Notes¶

Notes

tiny_norm now provides three normalisation layers: LayerNorm, BatchNorm1D, and BatchNorm2D. BatchNorm layers default to inference mode, using running_mean/running_var so MCU deployment can directly match PC-trained checkpoints.

Norm — LayerNorm: Stabilizing Activations Layer by Layer

During training, the distribution of each layer's input keeps changing (Internal Covariate Shift). Normalization pulls it back to a stable range.

Intuition¶

LayerNorm¶

LayerNorm normalizes each sample independently: compute mean and variance across all features of that sample, then normalize.

\[ \hat{x} = \frac{x - \mu}{\sqrt{\sigma^2 + \epsilon}}, \quad y = \gamma \cdot \hat{x} + \beta \]

\(\mu, \sigma\): mean and variance of the current sample (across feature dims)
\(\gamma, \beta\): learnable scale and shift (network decides the best distribution post-norm)

Why Before Activation?¶

Norm is typically applied before Activation (Pre-Norm), constraining the numerical range before entering the activation's saturation zone.

When to use LayerNorm?

LayerNorm works regardless of batch size—even batch=1. Ideal for Attention layers and sequence models.

LayerNorm¶

LayerNorm normalises along the last dimension (feat) without running statistics:

\[ \mu = \frac{1}{F}\sum_f x_f,\quad \sigma^2 = \frac{1}{F}\sum_f (x_f-\mu)^2,\quad \hat{x}_f = \frac{x_f-\mu}{\sqrt{\sigma^2+\varepsilon}} \]
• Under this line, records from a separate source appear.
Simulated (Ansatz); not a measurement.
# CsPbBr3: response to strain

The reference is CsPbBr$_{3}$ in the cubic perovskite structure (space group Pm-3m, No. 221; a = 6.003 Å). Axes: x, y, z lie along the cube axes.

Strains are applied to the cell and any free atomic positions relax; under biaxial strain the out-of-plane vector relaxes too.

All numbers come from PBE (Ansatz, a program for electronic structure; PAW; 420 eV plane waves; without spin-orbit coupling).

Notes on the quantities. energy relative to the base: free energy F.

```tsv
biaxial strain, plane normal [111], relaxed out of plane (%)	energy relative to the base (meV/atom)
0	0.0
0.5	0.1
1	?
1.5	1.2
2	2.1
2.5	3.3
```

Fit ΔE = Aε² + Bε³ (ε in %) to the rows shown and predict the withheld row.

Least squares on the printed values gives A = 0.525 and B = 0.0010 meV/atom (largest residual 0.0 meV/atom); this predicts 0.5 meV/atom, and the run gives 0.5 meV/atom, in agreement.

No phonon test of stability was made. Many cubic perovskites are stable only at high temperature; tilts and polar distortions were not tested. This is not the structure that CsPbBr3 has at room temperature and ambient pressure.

\[ y_f = \gamma_f \hat{x}_f + \beta_f \]

Learnable params: gamma/beta of shape [feat].
Default epsilon=1e-5.
Works with any rank as long as the last dim equals feat.

BatchNorm1D (Dense / MLP)¶

Input/output: [batch, feat].
Constructor: BatchNorm1D(int feat, float momentum=0.1f, float epsilon=1e-5f).
Training mode: computes per-feature batch mu/var and updates running stats:
running_mean = (1-m) * running_mean + m * mu
running_var = (1-m) * running_var + m * var
Inference mode: fuses each feature to scale+shift constants.

BatchNorm2D (Conv outputs)¶

Input/output: [N,C,L] (Conv1D) or [N,C,H,W] (Conv2D), same shape out.
Constructor: BatchNorm2D(int num_channels, float momentum=0.1f, float epsilon=1e-5f).
Statistics are computed per channel over all non-channel axes (N * spatial).
Inference mode also uses fused running_mean/running_var.

Training / Inference switch¶

Both BatchNorm1D and BatchNorm2D expose:

bn->set_training(true);   // batch stats + running-stat update
bn->set_training(false);  // running stats only

At model level:

model.set_training_mode(true);   // training
model.set_training_mode(false);  // inference

Practical guidance¶

Deployment inference: load gamma/beta/running_mean/running_var from PC training and keep training_mode=false.
Very small batches: prefer LayerNorm for more stable behavior.
Updated demos: example_mlp now includes a BatchNorm1D demo; example_cnn includes a BatchNorm2D demo with explicit mode switching and running-stat inspection.